You are supposed to get more placid, easy going, calmer as you get older but I think I might be bucking the trend.
People have always described me as a calm, easy going person- particularly, it has to be said, those who do not know me well. Perhaps the reality was that for much of my younger years I was scared of my shadow and far too keen on showing a calm competent exterior to cover over the insecurities within. Simply put, I wanted to please people, not to draw attention.
But at the age of 46, I find myself in a place where life has done most of its becoming, some of its being and may even be looking into its declining. Life, for the most part, has been very kind to me. I am loved (despite it all) and I have learnt how to love in return. I have what I need plus a little bit that I do not. I live in a rich country that has known internal peace and stability for my whole life.
So what makes me angry? I can not pretend towards being totally absent from grumpy old man syndrome so this might well be a factor. However, the anger in me is pushed by a conviction that this world we live in has contained within it some terrible disappointments. Is this really as good as it gets? Is there not more than this, better than this?
Growing up I was told that God would sort everything out- probably soon (a second coming of Jesus) but certainly ultimately. The second coming has been delayed it seems and if we do live in the ‘end times’ then God is taking his own sweet time to get it all over with. And in the meantime there are all those peddling a kind of religion that sees itself as a great big hoover for the righteous and the rest can just go to hell. And it makes me angry.
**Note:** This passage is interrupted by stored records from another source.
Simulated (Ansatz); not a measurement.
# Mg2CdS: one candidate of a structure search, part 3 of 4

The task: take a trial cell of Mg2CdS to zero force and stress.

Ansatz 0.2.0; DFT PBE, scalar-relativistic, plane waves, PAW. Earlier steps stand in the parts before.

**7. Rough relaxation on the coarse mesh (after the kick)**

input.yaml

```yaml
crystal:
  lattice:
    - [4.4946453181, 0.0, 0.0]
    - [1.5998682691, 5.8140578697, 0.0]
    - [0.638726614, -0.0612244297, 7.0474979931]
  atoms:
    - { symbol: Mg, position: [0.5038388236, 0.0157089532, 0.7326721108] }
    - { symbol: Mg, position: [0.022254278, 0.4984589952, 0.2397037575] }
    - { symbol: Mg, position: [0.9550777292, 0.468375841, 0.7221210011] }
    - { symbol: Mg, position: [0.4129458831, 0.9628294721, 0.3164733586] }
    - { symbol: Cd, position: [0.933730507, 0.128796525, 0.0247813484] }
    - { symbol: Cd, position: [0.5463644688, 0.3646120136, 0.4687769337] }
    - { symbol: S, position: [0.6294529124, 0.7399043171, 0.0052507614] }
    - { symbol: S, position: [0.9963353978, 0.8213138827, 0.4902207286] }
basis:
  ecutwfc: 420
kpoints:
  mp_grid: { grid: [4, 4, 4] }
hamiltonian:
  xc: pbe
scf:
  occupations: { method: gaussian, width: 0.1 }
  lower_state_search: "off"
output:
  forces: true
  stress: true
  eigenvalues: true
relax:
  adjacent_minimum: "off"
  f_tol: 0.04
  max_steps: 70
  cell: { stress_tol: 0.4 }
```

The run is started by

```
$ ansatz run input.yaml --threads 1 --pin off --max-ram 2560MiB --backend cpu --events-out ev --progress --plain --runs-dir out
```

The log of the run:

I grew into a society that despite the looming possibility of nuclear war still thought that all of the world’s problems could be solved by technology. But then came global warming and we seem powerless to change our greedy needy addiction to consumption even though it is killing us. Technology seems to be a means of giving separation from the problems; they look different when viewed through a screen. And it makes me angry.
But what makes me angriest of all at the moment is that despite a thousand years of history, we in the UK seem to becoming ever more feudal. The rich barons gallop by in their Ferrari’s and sneer at the great unwashed. And to convince themselves of their rightful place of election they demonise, denegrate and stereotype. They make poor-porn like the unbelievable shite that is Benefits Street. And whilst the poor lose out in a thousand cuts, the rich get richer. They get more stuff. And it makes me ANGRY.
I heard a story today of someone who had been without benefits for three months. The person had been working previously, but mental health problems had made it increasingly difficult and they lost their job. A shattered self confidence was made worse after a ATOS assessment regarded the person as fit for work. The end result was that they stopped leaving the house. The machinery of unemployment benefit was impossible. It was hard enough to breathe. Hard enough to think. Every day becomes a competition between distraction and overwhelming dread. Death seems a valid option.
Add into this the current nastiness in the media, and in the mouths of government ministers, about scroungers, wasters, smokers, gamblers, and the self esteem of people already near rock bottom falls further. Anyone who has seen this kind of defeat close up, or experienced it for themselves, knows these words to be what they are- pure propaganda used to justify a social policy geared towards wealth creation for those who already have wealth.
And it makes me incandescent.
Lest I give the impression that I am some kind of Jesus, turning over tables of injustice in the white heat of righteous indignation, I also get angry at computers that do not work, at my wife when she does not deserve it and my kids when they do.